I Don’t Play Games — If You Do, GTFO Of My Life

I’ve had enough relationships by now to learn that there’s no point in putting up with drama. A healthy partnership may not always be exciting, but stability and deep emotional connection are far better than dramatic highs and heartbreaking lows. If you bring nothing but an emotional roller coaster to my life, I’d rather you just leave now.

  1. Games are for kids, not grownups. Honestly, what is the point? I don’t get it and I never have. Games aren’t fun, or exciting, or an indication of deep passionate love. Mature adults don’t deal in trickery when it comes to relationships. If this is your M.O., know that I won’t be participating. You’d better go find some other girl.
  2. I deserve a man who only has eyes for me. If you feel the need to flirt with other women just to feed your insecure ego, then obviously we aren’t a good match. I’m perfectly capable of staying true to the person I love, and I want a partner who can do the same. You may not actually cheat, but the repercussions are still harmful to our relationship. If you aren’t secure enough to get your attention from only me, I’ll find a man who is.
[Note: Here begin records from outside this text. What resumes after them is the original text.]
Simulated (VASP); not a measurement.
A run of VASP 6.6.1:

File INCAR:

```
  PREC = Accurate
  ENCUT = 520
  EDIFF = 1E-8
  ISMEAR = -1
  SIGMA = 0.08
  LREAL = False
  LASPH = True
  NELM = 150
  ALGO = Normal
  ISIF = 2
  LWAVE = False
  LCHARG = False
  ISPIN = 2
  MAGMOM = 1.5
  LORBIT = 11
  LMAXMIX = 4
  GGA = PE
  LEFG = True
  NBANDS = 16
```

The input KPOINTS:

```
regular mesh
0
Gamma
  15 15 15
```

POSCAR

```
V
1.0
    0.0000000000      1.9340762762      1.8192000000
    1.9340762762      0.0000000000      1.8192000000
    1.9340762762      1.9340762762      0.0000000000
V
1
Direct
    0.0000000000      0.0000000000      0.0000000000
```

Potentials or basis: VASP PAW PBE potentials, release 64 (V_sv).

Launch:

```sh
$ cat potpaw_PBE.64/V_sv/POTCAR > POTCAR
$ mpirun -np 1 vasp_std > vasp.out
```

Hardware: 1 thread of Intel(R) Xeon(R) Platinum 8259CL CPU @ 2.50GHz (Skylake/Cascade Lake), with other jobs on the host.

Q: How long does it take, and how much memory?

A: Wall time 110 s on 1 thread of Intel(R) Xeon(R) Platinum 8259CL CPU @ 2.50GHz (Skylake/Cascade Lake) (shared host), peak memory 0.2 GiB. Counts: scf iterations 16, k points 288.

  3. If you want a relationship, you gotta man up. Look, dating isn’t all about love and romance. Relationships are hard work, and they require commitment and dedication. If you make up excuses for every mistake, it’s just not going to work. We all have flaws. If you can’t admit to your own imperfection, there’s no room for us to grow. You have to choose between me and your ego.
  4. Communication skills aren’t a bonus — they’re essential. Maybe you’ve never dated a grown woman who expects communication before, but that’s not really my problem. I won’t be with yet another man who can’t express his feelings or work out a conflict with me. I’ve had it with men who “forget” to communicate. If you won’t put in the energy necessary to be a good partner, I’ll bow out.
  5. Your ego will get you nowhere. If you think I’m not good enough for you, why are you even here? I won’t allow my boyfriend to patronize me or talk down to me. I’m better than that, and somewhere deep inside, so are you. You’re just afraid to let someone see it. That’s too bad, because I’d be the best woman you ever had if you would let go of all your baggage.
  6. I demand respect from my partner. It is, after all, one of the major tenets of a healthy, functional relationship. I respect any man I’m dating, but you have to do the same in turn. You can’t expect me to give you something that I’m not getting back. Your behavior isn’t cute and you can’t excuse it. Either you respect me or you don’t. There’s no middle ground.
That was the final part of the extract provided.